It's the time of year when the beach is beckoning, but nothing is worse than running out the door and finding flat surf, with half the country taking up space on the sand.
To avoid this, Newshub has scoured the country to find those slightly unknown and unmissable beaches.
Awaroa Bay, Tasman
Nothing could make a Kiwi prouder than seeing the beach saved by Givealittle. This beach is only accessible by boat, but I say head to Abel Tasman National Park, hop in a water taxi and find out what was worth nearly $3 million.
Lake Waimanu, Auckland
A little out of the way from Auckland's wild west coast, this lake lies at the end of a walk across huge sand dunes. Take a boogie board or something to slide down the dunes on, because this is one case where half the fun truly is in getting there.
Cathedral Cove, Coromandel
For those who've seen The Chronicles of Narnia: Prince Caspian, Cathedral Cove would certainly be familiar, but for others, prepare to be surprised by the beauty of this beach, just 10 minutes' drive from the Hot Water Beach in Hahei.
Lonely Bay, Coromandel
Just outside Whitianga, Lonely Bay is a short, yet steep walk from the carpark, but it's worth it. Down the bottom of the stairs, you'll find a beach filled with Pohutukawa, but light on crowds.
Tapotupotu Bay, Cape Reinga
Right at the top of the North Island, Tapotupotu Bay is reachable by car - somewhat of a rarity on this list - and boasts beautiful bush on one side and pristine ocean for a swimming on the other. It's also near several walkways, if you feel like you need a walk after the drive up.
New Chums Beach, Coromandel
It's a bit of a walk to get there, but just up the road from Whangapoua is a pristine wonder for Kiwi travellers over summer. If you want to avoid the walk, it's easily accessible by boat. New Chums regularly tops must-do lists, so it's certainly one you should see if you're in the area.

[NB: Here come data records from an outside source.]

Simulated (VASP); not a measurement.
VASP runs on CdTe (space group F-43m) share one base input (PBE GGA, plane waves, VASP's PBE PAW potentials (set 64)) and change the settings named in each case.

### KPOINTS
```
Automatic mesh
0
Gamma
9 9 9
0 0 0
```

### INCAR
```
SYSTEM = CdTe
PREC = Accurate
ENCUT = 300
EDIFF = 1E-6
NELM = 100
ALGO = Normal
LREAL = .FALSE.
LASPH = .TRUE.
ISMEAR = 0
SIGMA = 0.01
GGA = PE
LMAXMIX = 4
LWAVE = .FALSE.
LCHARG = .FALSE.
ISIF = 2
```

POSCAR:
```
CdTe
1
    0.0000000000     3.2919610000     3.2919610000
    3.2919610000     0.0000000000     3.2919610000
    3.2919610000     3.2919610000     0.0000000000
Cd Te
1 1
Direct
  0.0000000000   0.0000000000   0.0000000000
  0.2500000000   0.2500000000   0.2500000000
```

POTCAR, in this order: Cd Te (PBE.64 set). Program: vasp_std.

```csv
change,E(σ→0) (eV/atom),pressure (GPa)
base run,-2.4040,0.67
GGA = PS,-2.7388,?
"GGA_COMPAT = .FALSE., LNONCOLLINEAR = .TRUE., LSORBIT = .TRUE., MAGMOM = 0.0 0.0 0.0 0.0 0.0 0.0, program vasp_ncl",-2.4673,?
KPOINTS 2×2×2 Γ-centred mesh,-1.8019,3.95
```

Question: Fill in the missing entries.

Black Pebble Beach, Kaikōura
The North Island and particularly the Coromandel are certainly overrepresented in this list, but the south boasts some beautiful coast as well. Kaikōura is finally accessible by road again and visiting Black Pebble Beach, near the settlement of Kekerengu, means you may even see seals while you're there.
Maitai Bay, Northland
There's a rāhui on the removal of seafood from Maitai Bay, but there's nothing to stop you from heading down for a swim. Located on the outer Karikari Peninsula, 2km down a gravel road, the beach boasts a campground and plentiful pohutukawa to laze under.
Purakaunui Bay, Otago
One for the deep south, Purakaunui Bay is a surf beach with stunning views of cliff faces near the Catlin's. Ten kilometres to the north lies Jack's Blowhole, a spectacular 55m deep blowhole about 200m from the sea.
Tawhitokino Beach, Auckland
You'll have to get your timing right to get to Tawhitokino Beach - it's only accessible during low tide, but sometimes the wait is worth it. Located near Kawakawa Bay, Tawhitokino provides a sheltered place, where you can almost feel like you've escaped Auckland, despite not having gone far at all.